Detecting Headless Chrome’s Puppeteer Extra Stealth Plugin with JavaScript Browser Fingerprinting

Scraping Bot management

The headless mode of the Google Chrome browser, Headless Chrome, has been incredibly popular since its launch in 2017. A very useful tool for running automated tests, Headless Chrome is also extremely convenient for automating malicious web traffic, aka bots.

Here we will examine headless browsers, Headless Chrome, and the technologies bot developers are using to avoid detection, with particular focus on a library called “puppeteer-extra-plugin-stealth”.

What is a headless browser?

The graphical user interface (GUI) of a program is referred to as the head. Ergo, a headless browser is a browser without a GUI, which means it doesn’t render anything on the screen. Instead of controlling the browser’s actions via GUI, users control headless browsers via code instructions.

Under the hood, headless browsers behave just like other browsers. This makes them very convenient for developers, who benefit from all the features of real browsers, but need much less CPU/RAM.

Headless browsers can be used to run large-scale tests of web applications, navigate between pages without human interference, validate JavaScript functions, and much more. The most popular headless browser is Headless Chrome.

Unfortunately, headless browsers are also used for automating malicious tasks. The most common use cases are web scraping, credential stuffing/account takeover, increasing ad impressions, and scanning for vulnerabilities on a website.

What is Puppeteer?

To instrument Headless Chrome, developers can either use CDP (Chrome DevTools Protocol) or a higher-level framework. One such framework is Puppeteer, a NodeJS library that provides a high-level API to control Headless Chrome or Chromium over the DevTools Protocol.

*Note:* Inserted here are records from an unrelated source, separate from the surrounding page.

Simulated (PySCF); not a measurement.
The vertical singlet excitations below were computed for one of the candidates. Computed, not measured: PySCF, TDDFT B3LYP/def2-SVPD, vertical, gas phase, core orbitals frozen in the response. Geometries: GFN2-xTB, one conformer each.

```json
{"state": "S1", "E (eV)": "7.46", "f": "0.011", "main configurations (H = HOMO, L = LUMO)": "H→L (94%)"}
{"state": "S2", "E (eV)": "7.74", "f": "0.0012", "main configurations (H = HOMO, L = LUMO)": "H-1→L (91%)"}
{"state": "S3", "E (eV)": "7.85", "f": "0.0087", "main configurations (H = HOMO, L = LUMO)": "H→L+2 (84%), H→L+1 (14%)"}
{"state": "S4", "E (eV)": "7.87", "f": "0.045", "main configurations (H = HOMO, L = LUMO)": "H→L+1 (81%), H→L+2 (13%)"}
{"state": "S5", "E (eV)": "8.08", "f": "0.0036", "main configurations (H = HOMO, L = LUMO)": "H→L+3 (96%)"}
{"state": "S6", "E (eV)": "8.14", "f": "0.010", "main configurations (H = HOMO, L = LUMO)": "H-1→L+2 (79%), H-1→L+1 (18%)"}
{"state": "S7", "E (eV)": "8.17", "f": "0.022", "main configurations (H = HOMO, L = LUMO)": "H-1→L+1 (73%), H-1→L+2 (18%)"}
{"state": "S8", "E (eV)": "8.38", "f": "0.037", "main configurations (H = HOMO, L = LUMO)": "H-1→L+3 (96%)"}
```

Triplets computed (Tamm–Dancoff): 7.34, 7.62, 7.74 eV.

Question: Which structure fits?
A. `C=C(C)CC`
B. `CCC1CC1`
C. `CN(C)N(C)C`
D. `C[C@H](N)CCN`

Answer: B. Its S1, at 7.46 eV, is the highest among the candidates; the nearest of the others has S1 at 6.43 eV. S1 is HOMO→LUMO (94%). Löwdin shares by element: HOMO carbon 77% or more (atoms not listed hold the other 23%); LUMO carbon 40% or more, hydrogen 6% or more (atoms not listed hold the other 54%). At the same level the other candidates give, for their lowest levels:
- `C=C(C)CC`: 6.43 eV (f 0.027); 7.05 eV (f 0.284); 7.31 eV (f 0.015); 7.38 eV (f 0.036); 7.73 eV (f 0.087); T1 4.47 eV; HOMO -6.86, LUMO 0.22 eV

Puppeteer helps bot developers create their bots faster, since it already provides functions for many key tasks such as navigating to a page, waiting for a CSS element to be visible, etc. A light-weight wrapper called “puppeteer-extra” augments Puppeteer with plugin functionality, as detailed below.

Puppeteer’s success prompted others to follow suit. In 2020, Microsoft released Playwright (created by the team behind Puppeteer), an automation framework that allows developers to perform tests across multiple browsers.

Can Puppeteer be detected?

For bot developers, Puppeteer’s most useful feature is that it provides full browser functionality in addition to running Chrome in headless mode on a server. In this way, JavaScript content will be executed, and the request looks like it originates from a regular Chrome browser.

By default, Headless Chrome exposes the fact that it is automated via the “navigator.webdriver” property. But malicious actors quickly found ways to bypass this, and to circumvent common fingerprinting techniques by applying simple forging techniques.

Nonetheless, instrumenting Headless Chrome with a framework such as Puppeteer will still leave traces that make it possible to detect it as a non-human user. Even though Chrome and Headless Chrome are extremely similar, there are subtle differences in the browser fingerprint that can be used to distinguish between them.

Indeed, a few days after the release of Headless Chrome, I demonstrated that it was relatively easy to distinguish between a genuine Chrome browser used by humans and automated Headless Chrome browsers.

Puppeteer-extra-plugin-stealth to the rescue?

Of course, bot developers couldn’t accept that bots created with Headless Chrome and Puppeteer would be detected due to clues in their browser fingerprints. One response? Puppeteer-extra-plugin-stealth.

The stealth plugin exposes an API similar to Puppeteer, which makes it convenient for bot developers who are already using Puppeteer. Its main goal is to hide the browser’s headless state by erasing the subtle browser fingerprint differences between Headless Chrome and standard Chrome browsers (used by humans).

For example, the stealth plugin will erase differences such as “navigator.webdriver = true”, using the –disable-blink-features=AutomationControlled flag when launching Headless Chrome.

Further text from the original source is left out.